Saturday, January 22, 2011

From matters of fact to matters of concern

I think this transition to matters of concern as an emergent phenomenon can be helpful for recognizing and promoting different forms of agency and formulating the ASD approach.

References to be investigated are mostly by John Law and Bruno Latour.

John Law, After Method: Mess in Social Science Research, Routledge, London, 2004
Bruno Latour, "Where are the Missing Masses? The Sociology of a Few Mundane Artifacts", in Shaping Technology/Building Society: Studies in Sociotechnical Change, edited by Wiebe E. Bijker & John Law, MIT Press, USA, 1992, pp. 225–258.

Friday, January 21, 2011

A philosophical critic of human-centered design by Sha Xin Wei

"Our typical model of interaction has been of humans and their proxies engaging in an action-reaction ping-pong. And interaction design, even in its most enlightened mood has been centered on the human (viz. human-centered design), as if we knew what a human was, and where a human being ends and the rest of the world begins."

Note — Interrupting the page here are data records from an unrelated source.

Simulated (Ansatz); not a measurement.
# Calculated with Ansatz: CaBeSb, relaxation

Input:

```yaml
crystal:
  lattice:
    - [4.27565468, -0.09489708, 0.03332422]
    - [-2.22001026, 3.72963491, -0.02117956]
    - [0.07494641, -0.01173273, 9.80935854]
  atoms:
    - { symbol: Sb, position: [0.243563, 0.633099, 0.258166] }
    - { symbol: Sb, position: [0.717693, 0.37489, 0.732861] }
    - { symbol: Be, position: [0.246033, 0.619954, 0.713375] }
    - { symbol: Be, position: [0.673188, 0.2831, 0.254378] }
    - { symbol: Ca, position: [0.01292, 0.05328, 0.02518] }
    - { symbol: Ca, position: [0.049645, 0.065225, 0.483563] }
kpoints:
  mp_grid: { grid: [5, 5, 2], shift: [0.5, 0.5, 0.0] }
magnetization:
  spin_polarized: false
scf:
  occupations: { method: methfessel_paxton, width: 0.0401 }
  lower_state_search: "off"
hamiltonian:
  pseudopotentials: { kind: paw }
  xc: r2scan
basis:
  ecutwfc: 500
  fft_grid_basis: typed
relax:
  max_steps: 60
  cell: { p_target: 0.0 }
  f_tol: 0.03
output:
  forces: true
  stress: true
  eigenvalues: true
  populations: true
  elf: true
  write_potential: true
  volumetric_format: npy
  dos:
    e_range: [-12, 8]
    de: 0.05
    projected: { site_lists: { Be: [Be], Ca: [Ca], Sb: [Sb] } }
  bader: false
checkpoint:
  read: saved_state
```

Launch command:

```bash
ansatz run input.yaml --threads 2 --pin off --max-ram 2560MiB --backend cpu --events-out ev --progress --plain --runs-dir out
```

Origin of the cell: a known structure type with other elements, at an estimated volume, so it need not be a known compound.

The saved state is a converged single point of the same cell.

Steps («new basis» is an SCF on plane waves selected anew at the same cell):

Xin Wei Sha. 2007. Poetics of performative space. AI Soc. 21, 4 (June 2007), 607-624

Thursday, January 20, 2011

Activity Checklist by Kaptelinin

These are activity checklists created by Kaptelinin et al (1999). I think I can produce a checklist for agency sensitive design in a similar fashion.









Victor Kaptelinin, Bonnie A. Nardi, and Catriona Macaulay. 1999. Methods & tools: The activity checklist: a tool for representing the “space” of context. interactions 6, 4 (July 1999), 27-3

Wednesday, January 19, 2011

Agency over time

I'll not deal with long term transformations of agency over time, though I think it is important. Kaptelinin et al mentions about these changes over time and their importance:

"All practice is reformed and shaped by historical development. It is important to understand how tools are used not in a single instant of trying them out in a laboratory (for instance) but as usage unfolds over time. In that time, development may occur making the tool more useful and efficient than might be seen in a single observation" (Kaptelinin, 1999).

Thus,  I should at least discuss it at a certain extent to show my consideration of it.


Victor Kaptelinin, Bonnie A. Nardi, and Catriona Macaulay. 1999. Methods & tools: The activity checklist: a tool for representing the \“space\” of context. interactions 6, 4 (July 1999), 27-3

Tuesday, January 18, 2011

Continue with the concept of assemblage

I'll probably continue with the concept of assemblage and to an extent wearable environments rather than redesign of a totally different system/tool.

The next steps of the study are:
1) Review and assess relevant IXD methods/activities.
2) Assess workshop-1 and workshop-2 production and use phases
3) Analysis framework and suggestions for Lian's workshop
4) Design of workshop-3 (two phases) and Ethics application

Research Questions:
a) What does designing for agency mean?
b) How can we, as designers, assess our own design approach or processes?
c) How can we design for agency? How can we apply Agency Sensitive Design? What skills do I need? What do I need to do differently?

Project aim: Redesign of human-machine-environment assemblage to serve the activity of guiding a human actant over a track. thus it is not redesign of Enactive Coupler devices but relations between humans machines and environment.

Participants will have more choice and authority to configure their relationships. Here are the four things that I'm planning to do in order of priority:
i- customization/re-configurability
ii- increased role of space
iii- focus on a few ASD qualities: relationality, material agency, awareness in different forms( awareness of actors, artifacts, processes and as a designer design and agency relations). Support of tuning and design-in-use, some form of design tensions framework can be integrated.
iv- more AI

Monday, January 17, 2011

Participatory Design DC Diagrams

Two diagrams that were created during doctoral consortium sessions in Participatory Design Conference.



Sunday, January 16, 2011

Wearable Environments vs Redesign

There are two options for my research to go forward. The first one is to continue with the wearable environments workshops and apply and test ASD principles and strategies in these workshops.
The second one is to find an existing system or tool and redesign it according to ASD.
The advantage of the former is that it makes the thesis more coherent and and provides more consistent picture about the research. On the other hand, in the latter case we can compare the outcomes of two different design processes and may argue about the connections between ASD and the observed difference or effects. Redesign of an existing system has also the advantage of being familiar to both participants of workshops and larger research community.
An alternative might be to find an existing case which is reasonably closer to the workshops 1 and 2 involving Enactive Coupler devices.